# Ideal of cusp forms for $\Gamma_0(4)$ is principal

Let $\Gamma_0(4)$ be a congruence subgroup of $SL(2,\mathbb{Z})$ defined as

$$\Gamma_0(4)=\{M=\begin{pmatrix} a &b\\ c& d \end{pmatrix}\in SL(2,\mathbb{Z})\mid c=0\bmod 4\}.$$
Dedekind eta-function is defined as
$$\eta(z)=q^{1/24}\prod_{n\geq1}(1-q^n).$$

How to prove that the ideal of cusp forms for $\Gamma_0(4)$ is principal and generated by

$$f(z)=\eta(2z)^{12}?$$

#### Solutions Collecting From Web of "Ideal of cusp forms for $\Gamma_0(4)$ is principal"

The form $f(z)$ generates the $\Gamma_0(4)$ cuspforms (as an ideal over the
graded ring of all modular forms for $\Gamma_0(4)$) for much the same
reason that $\Delta(z) = \eta(z)^{24}$ generates the cuspforms for
the full modular group $\Gamma(1) = {\rm SL}_2({\bf Z})$: this $f$ is
a cuspform with no zeros in the finite plane, and it vanishes at each cusp
only to the multiplicity needed to make it a cuspform. Hence if $\varphi$
is any other cuspform, say of weight $w$, then $\varphi_1 := \varphi/f$
is a modular form of weight $w-6$, and we have written $\varphi$ as
$f \varphi_1$ for some modular form $\varphi_1$ as desired.

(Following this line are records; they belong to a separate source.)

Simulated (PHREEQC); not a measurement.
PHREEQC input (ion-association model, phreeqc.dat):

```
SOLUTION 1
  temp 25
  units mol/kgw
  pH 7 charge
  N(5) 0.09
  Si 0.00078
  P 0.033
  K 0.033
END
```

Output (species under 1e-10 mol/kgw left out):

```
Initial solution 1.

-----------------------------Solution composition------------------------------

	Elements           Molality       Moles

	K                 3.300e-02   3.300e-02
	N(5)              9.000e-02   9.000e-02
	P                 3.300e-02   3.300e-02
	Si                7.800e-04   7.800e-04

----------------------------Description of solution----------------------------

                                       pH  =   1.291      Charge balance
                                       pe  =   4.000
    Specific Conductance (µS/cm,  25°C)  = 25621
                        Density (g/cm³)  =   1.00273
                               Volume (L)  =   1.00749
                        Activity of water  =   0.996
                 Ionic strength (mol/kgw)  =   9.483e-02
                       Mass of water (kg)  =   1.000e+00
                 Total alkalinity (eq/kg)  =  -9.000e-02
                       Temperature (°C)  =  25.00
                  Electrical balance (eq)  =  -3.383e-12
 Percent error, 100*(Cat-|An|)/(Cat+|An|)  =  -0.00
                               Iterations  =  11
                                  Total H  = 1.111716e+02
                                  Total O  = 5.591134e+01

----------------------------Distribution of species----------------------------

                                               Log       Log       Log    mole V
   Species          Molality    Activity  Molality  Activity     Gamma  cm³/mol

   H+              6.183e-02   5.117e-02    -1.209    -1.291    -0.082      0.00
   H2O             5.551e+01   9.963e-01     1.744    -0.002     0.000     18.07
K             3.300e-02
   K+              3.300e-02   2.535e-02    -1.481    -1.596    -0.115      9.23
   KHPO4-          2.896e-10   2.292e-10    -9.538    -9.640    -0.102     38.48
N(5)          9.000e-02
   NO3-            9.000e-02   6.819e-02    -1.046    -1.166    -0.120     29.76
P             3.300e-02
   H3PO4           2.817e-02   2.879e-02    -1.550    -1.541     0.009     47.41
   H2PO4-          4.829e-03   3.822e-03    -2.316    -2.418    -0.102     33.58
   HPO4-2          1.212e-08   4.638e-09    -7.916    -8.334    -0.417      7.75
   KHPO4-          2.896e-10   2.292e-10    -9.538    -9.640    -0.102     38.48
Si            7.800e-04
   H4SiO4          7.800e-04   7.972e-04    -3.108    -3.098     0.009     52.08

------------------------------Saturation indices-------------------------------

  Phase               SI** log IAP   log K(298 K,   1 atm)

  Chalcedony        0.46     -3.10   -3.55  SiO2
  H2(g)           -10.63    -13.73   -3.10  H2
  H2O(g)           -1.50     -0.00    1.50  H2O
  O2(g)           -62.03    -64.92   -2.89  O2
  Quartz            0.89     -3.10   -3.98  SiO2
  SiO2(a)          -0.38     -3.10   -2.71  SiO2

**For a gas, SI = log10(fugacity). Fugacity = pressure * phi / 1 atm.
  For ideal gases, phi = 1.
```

The fact that there are no zeros in the finite plane is clear from
the product formula for $\eta(z)$. The vanishing order at the cusps
is easier to see if we change variables to $w := 2z$, because
then $f(z) = \eta(w)^{12}$ is a cuspform for the action of $\Gamma(2)$
on $w$, and the three cusps of $\Gamma(2)$ all have the same width
(namely $2$) because they’re transitively permuted by $\Gamma(1)$,
so $\eta(w)^{12}$ vanishes to order $1$ at each cusp.

Similar examples for other groups are $\eta(3z)^8$ for $\Gamma_0(9)$
(equivalently $\eta(z)^8$ for $\Gamma(3)$), and $(\eta(z)\eta(pz))^w$
for $\Gamma_0(p)$ with $p=2,3,5,11$ (i.e. the primes with $p+1\mid12$) and
$(p+1)w=24$. The last of these also works for $p=7$ and $p=23$
if we allow modular forms with quadratic character.